Massachusetts College Offers 'Refugee Scholarship' After Trump's Muslim Ban

The resistance continues.

A college in Massachusetts is standing up to President Donald Trump by offering a scholarship to students that come from one of the seven predominately Muslim countries recently placed on an immigration ban list.

Wheaton College’s “refugee scholarship” will prioritize students seeking immediate entrance to the U.S., in the hope that Trump’s ban will be lifted soon. The normal $60 application fee will also be waived for those students.

“The Wheaton Refugee Scholarship will cover all costs of attendance and will be awarded to a refugee student from a war-torn nation,” the school announced in a statement on Tuesday. “Selection preference will be for a qualified student from one of the seven nations outlined in the president’s recent executive order on immigration: Iran, Iraq, Libya, Somalia, Sudan, Syria, and Yemen.”  

Trump’s ban on refugees led to protests at airports across the nation. Even within the State Department, 900 employees formally denounced the president’s actions. 

Massachusetts Gov. Charlie Baker (R) also condemned Trump’s order.

“Governor Baker opposes applying religious tests to the refugee system and believes that focusing on countries’ predominant religions will not make the U.S. any safer, as terrorists have demonstrated a determination to strike from all corners of the world,” a spokesperson told The Boston Globe.

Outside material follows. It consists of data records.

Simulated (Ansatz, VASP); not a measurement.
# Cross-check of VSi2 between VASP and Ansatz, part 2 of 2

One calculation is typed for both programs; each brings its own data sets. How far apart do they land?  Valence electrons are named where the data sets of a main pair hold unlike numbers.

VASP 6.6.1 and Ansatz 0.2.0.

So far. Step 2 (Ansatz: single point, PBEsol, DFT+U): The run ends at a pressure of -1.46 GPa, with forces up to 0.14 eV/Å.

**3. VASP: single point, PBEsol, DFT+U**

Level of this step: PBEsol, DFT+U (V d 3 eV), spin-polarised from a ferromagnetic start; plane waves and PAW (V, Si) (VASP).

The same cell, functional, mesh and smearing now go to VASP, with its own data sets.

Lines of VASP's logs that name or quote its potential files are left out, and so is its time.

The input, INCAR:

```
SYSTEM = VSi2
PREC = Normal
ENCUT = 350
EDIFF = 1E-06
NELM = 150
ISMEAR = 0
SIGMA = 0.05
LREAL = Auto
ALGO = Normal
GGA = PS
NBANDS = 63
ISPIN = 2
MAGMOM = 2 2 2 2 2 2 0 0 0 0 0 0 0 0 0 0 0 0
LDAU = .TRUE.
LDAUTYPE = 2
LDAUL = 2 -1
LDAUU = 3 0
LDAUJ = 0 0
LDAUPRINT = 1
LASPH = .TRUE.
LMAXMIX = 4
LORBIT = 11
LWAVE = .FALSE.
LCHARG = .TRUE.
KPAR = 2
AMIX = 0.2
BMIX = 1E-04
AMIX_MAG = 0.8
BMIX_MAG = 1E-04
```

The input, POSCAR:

Along with a temporary ban on visitors from the seven countries, Trump’s executive order includes an indefinite ban on Syrians seeking shelter in the U.S. 

Boston Mayor Marty Walsh (D) and his staff are already trying to figure out how to use City Hall as an “emergency shelter” for undocumented immigrants.

“There are people around the world who have nothing to do with ISIS, and [Trump is] trying to make them all the same,” Walsh told the Boston Globe.

For its part, Wheaton says people from the affected countries “have faced extraordinary hardships and we believe it is our responsibility as global educators to make this commitment at this time.”